Needless to say, pea soup shall grace my stove top no more.

A Mild Winter, Why I Do Not Like Snow, Spiders

Approximately two seconds after I published my first post the realisation that I was going to have to follow it up dawned on me. Horror began to take a tight grip of my chest. It swiftly became that difficult second album. What if I used up all my good material in my first post? What if I suffered writer’s block? What if baby brain took over? (Baby brain, I can reveal, is not exclusive to pregnancy. It continues to get progressively worse as the apple of your eye grows into his childhood. Its pretty funny when, three months pregnant, you accidently put the milk in the cereal cupboard and your phone in the fridge door. Not so funny when your ‘baby’ is four and you’re still doing it. And this ailment is only exasperated by the arrival of a second baby. Let’s just say I’m pretty used to cold calls.) Then my baby sister saved my arse by posting this hilarious meme to my Facebook wall, and between that and a recent infestation of mosquitos in our back garden I found my inspiration.

Now, I know what you’re thinking. Mozzies? In the UK? In JANUARY? You see, its supposedly been a particularly mild winter here this year. Although I personally have still been wrapping up in forty layers before attempting to venture outside, and returning stamping my multi-socked feet and rubbing my multi-gloved hands together and exclaiming “Its bloody BALTIC out!”, just loud enough for the neighbours four doors down to hear. I guess to some extent it must be true, it hasn’t snowed this Winter, for which I am very, very, grateful. For those reading this who don’t know me personally, I’m an ex-pat Kiwi. New Zealand has a warm temperate climate, and where I grew up we don’t get snow.  It just doesn’t get cold enough. If you want to see snow, you have to go up ‘The Mountain’, a good few hours drive away. Suffice to say the first time I woke up to see snow here, it was something of a novelty, and I immediately threw some clothes on to get out and go stomp around in it. However, I’m one of those people that suffer an inability to get from A-B under normal circumstances without some form of balance related miscalculation, so you can guess I pretty much immediately went arse over tit in a massive way, ripping open my leggings and bruising my knee so bad I couldn’t walk on it for two days. It kind of took some of the shine off of it.  I now view snow with trepidation. I don’t go out in it unless I absolutely have to, when it comes down to a no way around it, we-are-gonna-starve-to-death-unless-I-get-groceries situation, and definitely NOT without strapping tennis racquets to my feet as makeshift snowshoes. If I ever move to, say, Canada, I am so screwed.

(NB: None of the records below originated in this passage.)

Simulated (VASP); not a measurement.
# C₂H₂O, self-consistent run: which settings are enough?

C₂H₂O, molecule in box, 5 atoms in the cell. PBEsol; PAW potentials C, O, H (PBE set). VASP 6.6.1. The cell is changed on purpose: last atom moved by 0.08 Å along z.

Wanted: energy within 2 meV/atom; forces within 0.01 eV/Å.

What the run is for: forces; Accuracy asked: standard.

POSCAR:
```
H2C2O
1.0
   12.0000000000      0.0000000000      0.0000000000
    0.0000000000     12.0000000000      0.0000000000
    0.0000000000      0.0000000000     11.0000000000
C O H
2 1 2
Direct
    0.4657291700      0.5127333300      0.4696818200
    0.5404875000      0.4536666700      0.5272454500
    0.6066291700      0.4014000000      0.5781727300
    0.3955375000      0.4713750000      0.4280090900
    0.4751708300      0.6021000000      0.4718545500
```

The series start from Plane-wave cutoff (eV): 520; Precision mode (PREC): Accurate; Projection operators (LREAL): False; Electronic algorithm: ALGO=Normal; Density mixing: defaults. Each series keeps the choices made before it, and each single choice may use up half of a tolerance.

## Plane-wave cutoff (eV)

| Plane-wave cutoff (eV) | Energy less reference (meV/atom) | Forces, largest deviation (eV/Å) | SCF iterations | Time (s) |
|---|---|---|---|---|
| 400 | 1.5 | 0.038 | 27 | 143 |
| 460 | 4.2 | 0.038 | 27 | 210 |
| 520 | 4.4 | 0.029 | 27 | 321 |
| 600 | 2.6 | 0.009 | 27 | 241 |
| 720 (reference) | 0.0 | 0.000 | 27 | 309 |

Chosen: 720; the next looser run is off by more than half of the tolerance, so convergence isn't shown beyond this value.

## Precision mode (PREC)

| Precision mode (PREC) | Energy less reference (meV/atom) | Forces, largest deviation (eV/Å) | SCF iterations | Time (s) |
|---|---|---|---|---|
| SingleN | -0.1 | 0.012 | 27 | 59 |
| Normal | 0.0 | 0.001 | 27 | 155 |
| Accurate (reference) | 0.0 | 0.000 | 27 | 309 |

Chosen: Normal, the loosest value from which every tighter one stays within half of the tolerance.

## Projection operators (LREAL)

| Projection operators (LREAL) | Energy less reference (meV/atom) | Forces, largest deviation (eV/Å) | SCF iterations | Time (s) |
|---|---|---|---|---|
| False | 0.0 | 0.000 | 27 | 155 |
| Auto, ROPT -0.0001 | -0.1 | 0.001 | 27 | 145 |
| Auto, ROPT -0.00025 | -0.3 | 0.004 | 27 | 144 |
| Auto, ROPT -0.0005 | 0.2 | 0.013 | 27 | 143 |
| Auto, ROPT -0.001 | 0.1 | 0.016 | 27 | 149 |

But I digress. My point was, its not as cold as it usually would be at this time of year, so things that would normally be hibernating or killed off by the drop in temperature, like the mosquitos, are thriving. When first I spotted the little blighters swarming around in our back garden I was halfway through the dishes and did what anyone else in my position would do; I ran out swinging my tea towel Karate Kid styles, hoping to take out as many as I could. I looked like I was winning to begin with, until one of the little b*stards managed to get up my sleeve and bite me. The next logical step in the mist of red rage I was under by this stage, was to dig out the can of Raid I had in the depths of the cupboard In Case of Spider Emergency. I must have emptied at least half a can on them, but it didn’t do jack sh*t. A couple of them might have looked a little dizzy, but that was about it. Indestructible bloody things.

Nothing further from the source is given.